One of the most important financial decisions that you should make is saving for your retirement. Consistent savings, even if they are modest, will help you a lot down the road - when you have no income!

A good choice to consider is a Pension Accumulation Plan. It helps you build a substantial retirement fund, by investing your savings systematically. And, now that you know why you should invest in a Pension Accumulation Plan, let’s have a detailed look at the benefits it offers.

They are of two types - Unit-Linked Pension Accumulation Plans and Non-Linked Pension Accumulation Plans.

  • In unit-linked plans, your money is invested in the stock market and your returns depend on market conditions.
  • In non-linked plans, you get a fixed sum of money when your policy matures.

Benefits Offered By Both Unit-Linked and Non-Linked Plans

  • Building A Retirement Fund

    Both plans give you an accumulated fund or a lump sum after a predefined period to cater to your retirement needs - so you can have a financially secure and comfortable life even if you aren’t earning.

  • Tax Benefits*

    These plans also offer tax benefits under the Income Tax Act, 1961 -
    • Section 80C - The premiums you pay are exempted from taxation.
    • Section 10(10A) - The amount you can withdraw from the maturity amount is exempted from taxation.

Benefits Offered By Unit-Linked Pension Accumulation Plans

Further, Unit-Linked Pension Accumulation Plans offer the following benefits -

  • Death Benefit

    Your nominee is eligible to receive the death benefit if you unfortunately pass away during the policy term. They will receive the higher of either -
    • Accumulated Fund Value, or
    • 105% of the total premiums paid.

  • Maturity/Vesting Benefit

    The premiums you pay are invested in various stock market funds, which determine the maturity benefit you will receive when the plan matures. You can get the higher of -
    • The accumulated Fund Value, or
    • A percentage of the total premiums you have paid. This percentage can range between 101% to 140%.

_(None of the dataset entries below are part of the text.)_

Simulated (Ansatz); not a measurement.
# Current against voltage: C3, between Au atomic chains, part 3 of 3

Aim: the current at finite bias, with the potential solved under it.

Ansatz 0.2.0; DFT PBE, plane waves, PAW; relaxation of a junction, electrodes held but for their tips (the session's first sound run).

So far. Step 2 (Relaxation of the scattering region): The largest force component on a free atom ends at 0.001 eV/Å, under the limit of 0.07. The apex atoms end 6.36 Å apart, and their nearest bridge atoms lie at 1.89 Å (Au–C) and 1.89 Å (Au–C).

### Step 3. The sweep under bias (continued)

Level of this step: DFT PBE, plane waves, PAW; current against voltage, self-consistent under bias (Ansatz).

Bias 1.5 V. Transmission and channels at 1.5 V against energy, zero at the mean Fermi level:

  • Instant and Tax-Free Switching

    You may wish to switch the fund you have invested in because of -
    • Market movement
      Market conditions influence fund performance. So, if the market doesn’t perform as well as you had expected, you can switch between fund options.
    • Change in Lifestage
      You can switch your funds depending on your life stage. For instance, you can maintain an aggressive position (high on equity) while you are young and earning well, and shift to a conservative position when you hit, say, 50.

      And, the best part about switching is its tax efficiency.

  • Transparency

    Your insurance company is expected to be 100% open and transparent about the plan you purchase. You will be given complete details about the funds your money is invested in, the charges levied, the value of the investment, past performance of the funds, etc. This ensures that you make a well-informed decision.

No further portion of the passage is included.